Martin Luther King, Jr. (Ebony, 1957) when being asked the question of “Do you think God approves the death penalty for crimes like rape and murder?”, answered that: “Capital punishment is against the best judgment of modern criminology and, above all, against the highest expression of love in the nature of God”. For many centuries, capital punishment has been one of the most controversial affairs for mankind, due to the complexity of humanity, justice, and its two-sided consequences. Executions are believed to have existed around 1760 BC, with the Code of Hammurabi. However, with the change of time and humans life quality, capital punishment has shown several drawbacks that need to be dealt with. This essay covers reasons for the abolishment of the death penalty, which are evidence of racism and discrimination, degradingly negative effects on the victims’ family and issues related to human rights.

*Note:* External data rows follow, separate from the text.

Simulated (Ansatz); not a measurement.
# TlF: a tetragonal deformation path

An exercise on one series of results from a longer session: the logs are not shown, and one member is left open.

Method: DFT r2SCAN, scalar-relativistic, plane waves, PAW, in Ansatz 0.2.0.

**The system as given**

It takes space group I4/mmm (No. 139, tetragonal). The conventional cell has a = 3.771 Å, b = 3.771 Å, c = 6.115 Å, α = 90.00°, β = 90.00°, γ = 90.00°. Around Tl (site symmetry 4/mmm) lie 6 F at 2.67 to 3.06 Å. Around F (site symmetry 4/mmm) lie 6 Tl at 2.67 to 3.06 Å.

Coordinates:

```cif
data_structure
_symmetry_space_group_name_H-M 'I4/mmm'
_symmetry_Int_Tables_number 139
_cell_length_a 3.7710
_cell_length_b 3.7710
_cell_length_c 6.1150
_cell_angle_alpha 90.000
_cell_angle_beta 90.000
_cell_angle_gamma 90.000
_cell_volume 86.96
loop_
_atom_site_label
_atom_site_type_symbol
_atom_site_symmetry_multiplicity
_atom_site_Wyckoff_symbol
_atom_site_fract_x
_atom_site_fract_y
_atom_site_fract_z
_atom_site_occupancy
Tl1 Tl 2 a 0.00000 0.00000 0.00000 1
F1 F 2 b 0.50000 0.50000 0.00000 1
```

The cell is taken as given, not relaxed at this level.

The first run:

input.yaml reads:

To begin with, although we are living in the age of globalization, racial discrimination in capital punishment is still apparent with various evidences. According to Mattie Elliott (Stop capital punishment, 2018), a study in North Carolina found that if the victim was white, the imposition of the death sentence to the defendants was 3.5 times more likely than in a similar circumstance but the victim was black. In addition, as claimed in Capital punishment in context, in 1990, an examination by the United States General found that in 82% of the cases they studied, those who murdered whites were more likely to be sentenced to death than those who murdered blacks. In an article by All That’s Interesting (updated 2019), the story of George Stinney Jr.- the youngest person to be executed in an electric chair when he was only fourteen, is one of the example of how discrimination used to exist in court. In the case of Geogre Stinney Jr., although he allegedly confessed the crime, there was no written record of the teen admitting to the murders. Eventually, after a 10-minute deliberation, the all-white jury accused him of first-degree murder and on the same day, they sentenced him to death by electric chair after a two-hour trial without any concrete evidence.
Humans oppose murdering, but why would we still agree with an execution, which aims at putting one’s life to an end? The death penalty might be regarded as a reimbursement for the victim and the victim’s family, but eventually what is left would still be a pain for both sides. According to Dr. Robert T. Muller (Psychology Today blog, Talking About Trauma, 2016), psychological studies have proved that the death penalty produces negative effects on families and friends of murder victims (referred to as “co-victims”). Also in his article, one University of Minnesota study found that just 2.5% of co-victims reported achieving closure as a result of capital punishment, while 20.1% said the execution did not help them heal. As John P. Kotter said in his book: “transformation is a process, not an event” (Leading change, 1996), every pain in life takes time to recover, not after one day or two, but it is a long process for anyone who suffers. From my viewpoint, I do not stand in favor of the offenders, since they have to pay for their wrongdoings, but I do not believe that taking one more life away is the proper solution for healing.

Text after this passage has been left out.